Review: ANASTASIA National Tour at Durham Performing Arts Center

By: Apr. 17, 2019

Review: ANASTASIA National Tour at Durham Performing Arts Center

Based on 20th Century Fox's 1997 animated film musical of the same name, Anastasia is inspired by the legend of Grand Duchess Anastasia Nikolaevna of Russia, who could have escaped the execution of her family. Years later, an amnesiac orphan named Anya hopes to find some trace of her past by siding with two con men who wish to take advantage of her likeness to the Grand Duchess.

In adapting the animated film for the stage, all the supernatural elements were omitted in favor of a more historical context. After having its world premiere at Hartford Stage in Connecticut almost a year earlier, the stage adaptation opened on April 24th, 2017 at the Broadhurst Theatre on Broadway. It recently concluded its run on March 31st last month after a run of 808 performances.

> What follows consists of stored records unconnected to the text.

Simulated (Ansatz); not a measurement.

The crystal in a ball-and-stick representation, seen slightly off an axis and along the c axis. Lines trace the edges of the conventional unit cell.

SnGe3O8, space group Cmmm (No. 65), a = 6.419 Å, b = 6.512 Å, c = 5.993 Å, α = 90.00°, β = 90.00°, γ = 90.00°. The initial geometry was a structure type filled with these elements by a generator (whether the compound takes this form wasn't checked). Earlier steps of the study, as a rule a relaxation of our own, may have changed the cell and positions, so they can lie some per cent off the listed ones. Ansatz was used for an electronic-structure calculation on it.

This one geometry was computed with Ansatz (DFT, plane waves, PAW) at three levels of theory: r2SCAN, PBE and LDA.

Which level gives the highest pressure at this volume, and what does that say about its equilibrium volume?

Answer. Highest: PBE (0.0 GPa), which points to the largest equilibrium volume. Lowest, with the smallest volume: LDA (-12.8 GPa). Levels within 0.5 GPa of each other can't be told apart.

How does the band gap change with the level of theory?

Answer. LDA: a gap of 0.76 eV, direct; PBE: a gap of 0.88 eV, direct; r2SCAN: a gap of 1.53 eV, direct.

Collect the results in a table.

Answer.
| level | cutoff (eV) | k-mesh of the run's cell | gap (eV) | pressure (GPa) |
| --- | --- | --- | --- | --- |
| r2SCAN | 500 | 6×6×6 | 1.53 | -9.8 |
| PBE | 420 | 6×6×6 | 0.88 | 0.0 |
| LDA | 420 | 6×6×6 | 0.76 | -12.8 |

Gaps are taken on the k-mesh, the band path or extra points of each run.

As for what I think of the show itself, this to me almost feels like the kind of musical Rodgers & Hammerstein would write back in the Golden Age of Broadway. It's a family oriented musical that fictionalizes history (The King & I, The Sound of Music), features a stunning ballet sequence in the middle (Oklahoma!, Carousel), and a lush, beautiful score that successfully moves the story along. Lynn Ahrens & Stephen Flaherty took five of the songs they wrote for the cartoon, and augmented them with about 14 new ones written just for the stage, and they all blend in so seamlessly well. The score is also brought to life by Doug Besterman's incredible orchestrations.

Book writer Terrence McNally does a great job of taking the essence of the animated film, yet completely re-thinks the plot as a Broadway musical. Not only does it take a more historical approach, but it also moves some of the pre-existing songs to different places in the plot, and goes deeper into the story and characters. This allows an opportunity for the cast to work with some great material, bringing in grade-A performances. Lila Coogan proves to be quite a strong Anya as she goes from a street sweeper with amnesia in the beginning of the show, yet starts to remember more of her past as the night goes on. Coogan even offers some breathtaking solos in Act I with her renditions of 'In My Dreams' (one of the new songs) and 'Journey to the Past' (the Oscar nominated classic from the film). When that latter number begins, I could definitely hear the excitement coming from the audience.

At the performance I was in attendance for, Matt Rosell went on for Stephen Brower as Dimitry. Rosell does a great job as the young con man who teams up with Vlad Popov, an ex-member of the Imperial Court, to groom a naive girl to become Anastasia in order to receive the reward from the Dowager Empress. In fact, watching Anya and Dimitry's chemistry grow from how they don't get along at first to caring more for each other is quite a delight. Edward Staudenmayer not only proves to be quite a comedic highlight as Vlad, but he is also well-matched by Tari Kelly as the Dowager Empress's lady-in-waiting, Countess Lily Malevsky-Malevitch. While she doesn't appear in the show until Act II, we the audience learn about her near the end of Act I as Vlad expresses his hopes of winning her back. Joy Franz gives a heartfelt performance as Dowager Empress Maria Feodorovna. That character only appears in the beginning of the first act, but does appear more in the second act, even offering up some heartbreaking moments.

Under the direction of Darko Tresnjak, he has Alexander Dodge's neatly designed physical set in the foreground with some impressive projections (courtesy of Aaron Rhyne) in the background. They provide more context to the locations every scene takes place in. Everything else beautifully compliments one another with Donald Holder's lighting, Linda Cho's costumes, and Peggy Hickey's terrific choreography.

I will say that the one quibble I probably have is the new character of Gleb Vaganov, a general for the Bolsheviks who receives orders to kill Anya. He replaces the dangerously evil and power-crazed sorcerer, Rasputin, from the cartoon. While Gleb seems to have potential to be this Javert-like character as he's an official going after the protagonist, yet has all these conflicted emotions, he for some reason just doesn't feel like a big enough threat in the plot. Though with that being said, actor Jason Michael Evans does make the best with what he's given.

Overall, Anastasia is a great family musical that never once talks down to kids at all. It not only has comic relief that flows naturally from the actors instead of being played for laughs, but also themes that should resonate with audiences of all ages. This show is about finding hope, love, and family. I highly recommend it. This national touring production is currently playing at the Durham Performing Arts Center through April 21st.